George Caleb Bingham & Some Landscaping Friends

George Caleb Bingham - A kind of history. A kind of style. It's the stillness that warms me. Yes he plays with the light, but not like all those romantic sentimental myth-makers.
Winslow Homer - Workmanlike and truthful? I'm not sure; it's the strong very deliberate compositions he employs together with his ease of execution that keeps me returning to his paintings.

Thomas Eakins - odd combinations of hard-edged naturalism with softer looser elements. Disconcerting.

Eastman Johnson - Paintings more sensuous than Homer but somehow not quite finished.

Albert Pinkham Ryder - Like Turner probably born a century too early.

Ralph Albert Blakelock - Sentimental nostalgia fit only for shadow puppet show backgrounds.

George Inness - Once he got past the romantic stage his tonal work was quite superb.

William Merritt Chase - Artist sees European Impressionism and goes to the beach in America. A shark wouldn't have gone astray.

John Henry Twachtman - I think I would've like to have seen his snow melt.

Julian Alden Weir - Strong compositions influenced by those Japanese prints we all love, with Cezanne's palette painted rather flatly.

Childe Hassam - Camille Pissarro goes to New York.

Robert Henri - Impressionism into Expressionism. Braver renditions of cities than most contemporaries.

John Sloan - Quirky, yet a realist. An American painter.

George Luks - Pushed that paint around like he was really trying to do something. I like that he tried.

William James Glackens - Renoir goes to New York.

Everett Shinn - Verging on Illustration but nice to see the use of line.

Ernest Lawson - Pissarro goes to New York.

Maurice Prendergast - lighter daubings on dark. Post-Impressionism arrives in New York.

George Wesley Bellows - An American paints New York like an American. Finally.

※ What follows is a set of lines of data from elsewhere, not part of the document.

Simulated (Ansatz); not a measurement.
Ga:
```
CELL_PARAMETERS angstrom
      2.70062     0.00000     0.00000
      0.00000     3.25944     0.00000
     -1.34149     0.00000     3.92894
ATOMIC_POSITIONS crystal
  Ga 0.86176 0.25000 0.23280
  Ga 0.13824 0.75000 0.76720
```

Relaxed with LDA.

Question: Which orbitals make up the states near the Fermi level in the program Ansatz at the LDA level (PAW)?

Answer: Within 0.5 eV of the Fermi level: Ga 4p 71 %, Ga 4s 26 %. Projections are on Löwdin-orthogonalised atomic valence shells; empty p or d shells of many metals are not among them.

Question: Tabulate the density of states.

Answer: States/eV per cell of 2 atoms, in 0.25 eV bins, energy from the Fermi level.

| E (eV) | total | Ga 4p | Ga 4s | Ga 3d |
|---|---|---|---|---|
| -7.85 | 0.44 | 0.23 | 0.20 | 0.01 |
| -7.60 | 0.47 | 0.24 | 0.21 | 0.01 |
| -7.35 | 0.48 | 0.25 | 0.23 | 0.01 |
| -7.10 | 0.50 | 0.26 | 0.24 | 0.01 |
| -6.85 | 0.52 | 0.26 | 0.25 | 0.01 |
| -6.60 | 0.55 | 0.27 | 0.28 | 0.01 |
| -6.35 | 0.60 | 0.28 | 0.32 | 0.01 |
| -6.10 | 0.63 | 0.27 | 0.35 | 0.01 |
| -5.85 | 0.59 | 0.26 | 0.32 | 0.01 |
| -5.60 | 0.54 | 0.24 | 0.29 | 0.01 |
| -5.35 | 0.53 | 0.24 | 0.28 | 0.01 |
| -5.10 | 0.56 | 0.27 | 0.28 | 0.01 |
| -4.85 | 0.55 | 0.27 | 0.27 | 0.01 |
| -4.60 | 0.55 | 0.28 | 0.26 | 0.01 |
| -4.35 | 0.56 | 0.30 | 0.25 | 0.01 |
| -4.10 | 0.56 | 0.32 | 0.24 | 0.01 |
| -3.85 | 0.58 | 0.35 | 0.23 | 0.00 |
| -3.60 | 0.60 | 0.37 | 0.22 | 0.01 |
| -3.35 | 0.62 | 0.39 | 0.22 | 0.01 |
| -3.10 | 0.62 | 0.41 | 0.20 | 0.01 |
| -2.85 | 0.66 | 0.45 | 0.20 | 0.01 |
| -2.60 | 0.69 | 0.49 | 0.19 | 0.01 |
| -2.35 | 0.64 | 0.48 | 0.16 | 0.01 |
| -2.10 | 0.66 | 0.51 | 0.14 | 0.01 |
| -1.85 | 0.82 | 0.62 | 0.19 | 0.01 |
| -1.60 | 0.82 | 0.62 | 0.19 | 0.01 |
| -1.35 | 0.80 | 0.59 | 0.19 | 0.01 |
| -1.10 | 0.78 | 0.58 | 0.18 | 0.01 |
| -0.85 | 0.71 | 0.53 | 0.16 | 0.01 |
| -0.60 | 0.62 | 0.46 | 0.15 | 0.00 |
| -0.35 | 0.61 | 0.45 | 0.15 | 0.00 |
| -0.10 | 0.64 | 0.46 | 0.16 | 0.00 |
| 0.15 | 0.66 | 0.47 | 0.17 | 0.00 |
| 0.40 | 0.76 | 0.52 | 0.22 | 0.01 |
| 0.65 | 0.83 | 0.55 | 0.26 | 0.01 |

Rockwell Kent - Shape and simplicity. Now we're going somewhere.

Edward Hicks - Whoops, too much simplicity.

Joseph Pickett - Bold and strong.

John Kane - Almost a painter. More natural than Lowry was to attempt later.

Anna May Robertson Moses - I don't like my folk artists to be so nostalgic.

Grant Wood - Wouldn't he? A man with great ideas, and a sister and a dentist.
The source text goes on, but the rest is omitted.